1512. Number of Good Pairs
(LeetCode easy question)
Given an array of integers nums, return the number of good pairs.
A pair (i, j) is called good if nums[i] == nums[j] and i < j.
Example 1:
Input: nums = [1,2,3,1,1,3]
Output: 4
Explanation: There are 4 good pairs (0,3), (0,4), (3,4), (2,5) 0-indexed.Example 2:
Input: nums = [1,1,1,1]
Output: 6
Explanation: Each pair in the array are good.Example 3:
Input: nums = [1,2,3]
Output: 0Constraints:
1 <= nums.length <= 1001 <= nums[i] <= 100
Let us first understand the question, what it means. Let us take the first example nums = [1,2,3,1,1,3].
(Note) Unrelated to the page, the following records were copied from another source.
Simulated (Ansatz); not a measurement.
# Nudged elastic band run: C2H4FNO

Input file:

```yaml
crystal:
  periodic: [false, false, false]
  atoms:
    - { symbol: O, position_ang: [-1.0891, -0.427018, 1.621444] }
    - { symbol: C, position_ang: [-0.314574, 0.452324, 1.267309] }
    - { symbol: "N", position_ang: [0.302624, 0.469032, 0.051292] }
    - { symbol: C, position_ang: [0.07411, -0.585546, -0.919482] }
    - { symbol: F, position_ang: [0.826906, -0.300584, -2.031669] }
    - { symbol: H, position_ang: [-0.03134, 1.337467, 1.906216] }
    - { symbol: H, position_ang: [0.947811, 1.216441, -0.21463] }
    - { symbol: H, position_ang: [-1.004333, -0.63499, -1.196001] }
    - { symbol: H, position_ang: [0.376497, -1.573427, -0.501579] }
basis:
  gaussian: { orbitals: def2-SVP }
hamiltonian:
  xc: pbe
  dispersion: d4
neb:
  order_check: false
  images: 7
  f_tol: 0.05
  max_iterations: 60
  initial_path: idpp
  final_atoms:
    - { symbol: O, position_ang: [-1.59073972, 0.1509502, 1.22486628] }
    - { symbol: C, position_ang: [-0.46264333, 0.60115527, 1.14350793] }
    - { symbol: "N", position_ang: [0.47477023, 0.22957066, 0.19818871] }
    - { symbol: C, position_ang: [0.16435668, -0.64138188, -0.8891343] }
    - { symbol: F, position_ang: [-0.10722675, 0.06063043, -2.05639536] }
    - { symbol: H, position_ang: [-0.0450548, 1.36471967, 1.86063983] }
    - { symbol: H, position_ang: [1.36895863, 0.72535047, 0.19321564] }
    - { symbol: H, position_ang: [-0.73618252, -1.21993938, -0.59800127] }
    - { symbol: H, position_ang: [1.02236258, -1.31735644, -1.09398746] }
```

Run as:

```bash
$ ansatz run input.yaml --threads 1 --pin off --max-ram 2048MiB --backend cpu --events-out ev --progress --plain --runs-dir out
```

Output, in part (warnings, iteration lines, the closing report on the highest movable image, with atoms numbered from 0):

Now the question says if nums[i]==nums[j] and i<j then count the number of pairs satisfying the given criteria. So let us find out how many such pairs exist,
nums[0] == nums[3] and 0 < 3 , count = 1
nums[0] ==nums[4] and 0 < 4 , count = 2
nums[3] ==nums[4] and 3 < 4 , count = 3
nums[2] == nums[5] and 2 < 5 , count = 4
So the total count here is 4 and so is the desired answer.
So the first basic approach that comes to my mind is the brute force approach. Let us discuss it below.
Brute-Force approach
Here I will use two loops, one inside the other, and will check if the array elements satisfy the given condition. Seems easy right? Let us code it.
class Solution {
public:
int numIdenticalPairs(vector<int>& nums) {
int count = 0;
for(int i=0;i<nums.size()-1;i++)
{
for(int j=i+1;j<nums.size();j++)
{
if(i<j && nums[i]==nums[j])
count++;
}
}
return count;
}
};I have used a count variable to keep track of the total number of such pairs. Can you say anything about the time & space complexity?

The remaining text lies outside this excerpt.